Case ID: colo_72/html/0375-01.html
Source: Caselaw Access Project
Author: {"author": "Mr. Justice Whitford", "license": "Public Domain", "url": "https://static.case.law/"}
Date Created: 2024-08-24T03:29:51.129683

No. 10,483.
    Miller v. The People.
    Decided December 4, 1922.
    Plaintiff in error was convicted of obtaining money by false pretenses.
    
      Affirmed.
    
    
      On Application for Supersedeas.
    
    1. .-Criminal Law — False Pretenses — Check Endorsement. One who by false representations induces another to endorse a check for the payment of money, which the endorser thereafter is compelled to pay to a holder for value, is guilty of obtaining a thing of value by false pretenses, under the provisions of section 1849, R. S. 1908.
    
      
      Error to the District Court of the City and County of Denver, Hon. Charles C. Butler, Judge.
    
    Mr. John M. Glover, for plaintiff in error.
    Mr. Victor E. Keyes, attorney general, Mr. Charles R. Conlee, assistant, for the people.
   Mr. Justice Whitford

delivered the opinion of the court.

This is an application for supersedeas. The sole question is the sufficiency of the information. The prosecutor was induced by the false representations of the defendant to endorse a check for $33.95, which subsequently he, as endorser, was compelled to pay to the holder for value.

Section 1849 of the Revised Statutes of 1908 defines false pretenses as follows:

“If any person or persons shall knowingly and designedly; by any false pretense or pretenses, obtain from any other person or persons any chose in action, money, goods, wares, chattels, effects, or other valuable thing whatever, with intent to cheat or defraud any such person or persons of the same, every person so offending shall be deemed a cheat.”

It is urged that the motion in arrest of judgment should have been sustained, because the endorsement by Gard, the prosecutor, was not a thing of value, and therefore not within the purview of the statute. The information, however, alleges that the “endorsement of Gard was a thing of value, to-wit, of the value of $33.95.” The instant Gard signed the check and re-delivered it with his endorsement to the defendant, he assumed a liability by virtue of the endorsement, and the check thereby became a thing of value to him. It was an obligation to pay to the holder, other than the defendant, the face of the check, and it thereby assumed a commercial and exchangeable value.

In State v. Thatcher, 35 N. J. Law, 445, it is said:

“Is the maker’s own note or contract of suretyship a valuable thing? The signing of the name was an act — the name, when signed, was a thing. Was it a thing of any value? 'While it remained locked up in his secretary, it was of no value to the maker, but eo instanti it passed out of his hands by the fraud, it bécame impressed with the qualities of commercial paper, and possessed to him the value which it might cost to redeem it from a bona fide holder.”

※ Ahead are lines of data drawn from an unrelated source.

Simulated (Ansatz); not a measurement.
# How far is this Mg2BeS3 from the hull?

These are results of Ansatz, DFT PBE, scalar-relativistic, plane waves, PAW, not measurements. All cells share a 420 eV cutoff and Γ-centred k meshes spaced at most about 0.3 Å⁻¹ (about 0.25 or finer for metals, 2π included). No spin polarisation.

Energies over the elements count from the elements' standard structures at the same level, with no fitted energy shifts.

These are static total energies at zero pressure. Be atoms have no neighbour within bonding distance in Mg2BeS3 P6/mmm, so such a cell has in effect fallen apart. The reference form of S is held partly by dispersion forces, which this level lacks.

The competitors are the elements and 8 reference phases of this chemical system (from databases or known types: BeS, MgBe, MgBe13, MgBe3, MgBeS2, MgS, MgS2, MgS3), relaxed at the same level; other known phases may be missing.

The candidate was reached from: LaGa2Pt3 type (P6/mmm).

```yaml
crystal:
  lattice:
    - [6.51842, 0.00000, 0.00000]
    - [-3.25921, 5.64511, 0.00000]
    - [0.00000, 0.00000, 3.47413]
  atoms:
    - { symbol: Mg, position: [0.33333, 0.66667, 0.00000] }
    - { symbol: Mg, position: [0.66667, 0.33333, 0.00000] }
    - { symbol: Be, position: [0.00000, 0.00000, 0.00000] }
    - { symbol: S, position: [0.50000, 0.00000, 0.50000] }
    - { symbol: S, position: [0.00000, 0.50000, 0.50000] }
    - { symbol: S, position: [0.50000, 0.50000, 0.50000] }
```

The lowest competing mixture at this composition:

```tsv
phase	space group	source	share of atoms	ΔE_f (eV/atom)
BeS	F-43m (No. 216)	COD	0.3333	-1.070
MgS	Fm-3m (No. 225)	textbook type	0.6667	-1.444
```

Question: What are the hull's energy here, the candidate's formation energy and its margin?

This court said, in Knepper v. People, 63 Colo. 396, 403, 167 Pac. 781:

“A promissory note, being subject to ownership, is, under this statutory definition, personal property even in the hands of the maker, and so is within the purview of Sec. 1849, it. S. 1908.
“* * * Our statutes, include 'choses in action * * * chattels, effects, or any other valuable thing, the procuring of which by false pretenses with fraudulent intent shall constitute a crime. The statute does not specifically require that any of these enumerated classes of personal property shall have value in the hands of the person swindled. If, the instant they are reduced to possession by the swindler they have value,' that meets the requirements of the statute.”

Supersedeas denied; judgment affirmed.

Mr. Chief Justice Scott and Mr. Justice Denison concur.